December 24, 2017
Fourth Sunday of Advent
slide 1: Unknown (Novgorod school), Annunciation, 12th century, tempera on panel Russian
Just a few days ago the winter solstice brought us the shortest day and longest night of the year. This morning, our part of the world has just begun to tilt towards the sun. We have gained one more minute of daylight since the solstice.
slide 2: Simone Martini, The Angel and the Annunciation, 1333, tempera on panel, Galleria degli Uffizi, Florence
Tonight we will celebrate the coming of Christ into the world, 2000 years ago as a helpless infant, and at the end of time when God will dwell among us again. In that new heaven and new earth, we are told, God will wipe away every tear; and death, mourning, crying, and pain will be no more. But right now it is still Advent, the time of waiting.
slide 3: Merode Altarpiece Robert Campin and workshop, 1427, Oil on oak panel Central panel 64 x 63 cm each wing 65 x 27cm
Waiting is hard. This has been a hard year for those of us who care about peace and justice in this here-and-now world. And even though it will be Christmas, when we wake up on Monday morning, nothing in this here-and-now world will have changed. The earth will still be trapping greenhouse gases, the glaciers will still be shrinking, the coastal waters rising. The Dreamers and their families will still be in danger of being deported. The safety net for poor people will continue to be shredded. People in positions of power will still act as though no one else matters. And people’s lives will continue to be shattered by violence, by famine, by drought and storm and earthquake and flood. And yet, the angel says, Do not be afraid.
slide 4: Fra Angelico, Annunciation, c. 1450, fresco, Museo di San Marco, top of dormitory stairs, Florence, Italy
In the midst of all this, we hear the angel’s impossible assurance that all is well. Do not be afraid, the angel tells Mary, for nothing is impossible with God.
slide 5: Sandro Botticelli, The Annunciation, c. 1485 Tempera and gold on wood Florence (now at Metropolitan Museum of Art, NY)
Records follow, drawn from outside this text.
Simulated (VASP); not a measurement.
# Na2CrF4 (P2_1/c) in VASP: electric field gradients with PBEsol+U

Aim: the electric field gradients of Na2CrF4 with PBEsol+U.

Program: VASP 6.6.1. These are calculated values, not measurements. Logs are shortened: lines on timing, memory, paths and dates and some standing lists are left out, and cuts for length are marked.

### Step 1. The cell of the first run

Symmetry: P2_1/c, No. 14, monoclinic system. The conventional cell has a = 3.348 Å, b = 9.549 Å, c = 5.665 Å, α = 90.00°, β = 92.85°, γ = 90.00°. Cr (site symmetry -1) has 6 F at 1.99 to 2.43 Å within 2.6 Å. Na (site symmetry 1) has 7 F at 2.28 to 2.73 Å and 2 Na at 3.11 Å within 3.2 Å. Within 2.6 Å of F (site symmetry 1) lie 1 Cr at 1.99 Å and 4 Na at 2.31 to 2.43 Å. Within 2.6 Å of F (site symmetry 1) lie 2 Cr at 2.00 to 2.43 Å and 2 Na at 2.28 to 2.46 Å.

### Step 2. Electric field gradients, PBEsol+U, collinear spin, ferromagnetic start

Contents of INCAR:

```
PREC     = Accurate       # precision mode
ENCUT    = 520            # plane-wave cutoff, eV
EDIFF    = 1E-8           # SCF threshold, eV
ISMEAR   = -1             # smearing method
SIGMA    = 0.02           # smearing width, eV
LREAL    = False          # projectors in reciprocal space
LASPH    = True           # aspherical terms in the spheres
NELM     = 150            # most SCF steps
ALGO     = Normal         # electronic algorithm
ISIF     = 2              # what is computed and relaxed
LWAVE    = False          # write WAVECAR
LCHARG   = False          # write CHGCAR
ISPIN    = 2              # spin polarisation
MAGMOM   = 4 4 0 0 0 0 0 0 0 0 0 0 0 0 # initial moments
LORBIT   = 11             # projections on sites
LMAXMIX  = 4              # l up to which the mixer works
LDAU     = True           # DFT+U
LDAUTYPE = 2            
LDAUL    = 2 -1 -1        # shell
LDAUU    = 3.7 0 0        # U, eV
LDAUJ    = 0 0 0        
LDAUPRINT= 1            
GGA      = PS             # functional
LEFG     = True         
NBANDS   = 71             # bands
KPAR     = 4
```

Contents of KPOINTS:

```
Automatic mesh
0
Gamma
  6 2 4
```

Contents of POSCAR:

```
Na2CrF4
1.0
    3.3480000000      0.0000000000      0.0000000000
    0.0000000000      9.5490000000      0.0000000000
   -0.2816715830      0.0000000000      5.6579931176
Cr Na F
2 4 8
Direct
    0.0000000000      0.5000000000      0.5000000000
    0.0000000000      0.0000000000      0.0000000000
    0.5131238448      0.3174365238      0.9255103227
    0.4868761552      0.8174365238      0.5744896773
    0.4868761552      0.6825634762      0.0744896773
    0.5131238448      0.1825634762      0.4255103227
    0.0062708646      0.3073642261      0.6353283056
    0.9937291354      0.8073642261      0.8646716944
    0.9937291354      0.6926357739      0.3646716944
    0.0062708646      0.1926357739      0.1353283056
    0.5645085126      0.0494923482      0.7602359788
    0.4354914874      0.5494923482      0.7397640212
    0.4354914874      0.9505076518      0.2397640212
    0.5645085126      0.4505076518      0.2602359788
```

Angels – literally “messengers” – are pretty ambiguous creatures in the bible. Sometimes they are experienced as God’s own self, sometimes as otherworldly beings with many eyes and wings, sometimes looking just as human as any one of us. Always, angels bring perplexing news — names will be changed; battles will be won or lost; childless old women and young virgins who have never known a man will have babies; a king will be born in a stable; there will be peace on earth, good will to all. Angels fly through the air, blow trumpets, and attend the heavenly throne. They visit humans to challenge and to comfort. And whatever the rest of their message, they almost always say, “Do not be afraid.”
slide 6: Lorenzo Lotto, Annunciation, c. 1527. Oil on canvas. Pinacoteca Comunale, Recanati (Macerata), Italy
In the Gospel according to Matthew, the angel comes to Joseph, saying “Do not be afraid to take Mary as your wife.” In Luke’s telling, from which most of our stories about the birth of Jesus come, the angel comes to Zachariah, saying “Do not be afraid, Zechariah, for your prayer has been heard. Your wife Elizabeth will bear you a son, and you will name him John.” Later, the angel comes to Mary and says, “Do not be afraid, Mary, for you have found favor with God.” Nine months later, an angel of the Lord stood before some terrified shepherds and said, “Do not be afraid; for see—I am bringing you good news of great joy”.
Do not be afraid, the angels says to all those people so long ago.
slide 7: Girolamo da Santacroce The Annunciation, c.1540, Italy, oil on panel, Minneapolis Institute of Art
Last week, Glen and I were in Los Angeles to attend the memorial service for his mother. On Sunday we went to church with his dad, where the preacher talked about the grey, colorless, ashy places of our lives. He said that the role of the church is to produce beautiful things as a sign of hope. Too often, he lamented, the church is known for activities that make the world uglier. Beauty, he said, helps the world to imagine what the beautiful Realm of God looks like.
slide 8: Alphonso, South Indian, b 1940 in Takenaka & O’Grady, The Bible Through Asian Eyes (Auckland, NZ: Pace Publishing, 1991) 75.
As many of you know, I find the word “beauty” problematic, especially when it is applied to art. I want art to be true, not beautiful. Still, I think that Pastor Jason has a point. By honoring the honest expression of anguish and lament—for the tears that Marjory so often reminds us are signs of the holy—we can allow something new and beautiful to rise up out of the ashes. We can become a vision of hope for a world that is in constant turmoil and pain.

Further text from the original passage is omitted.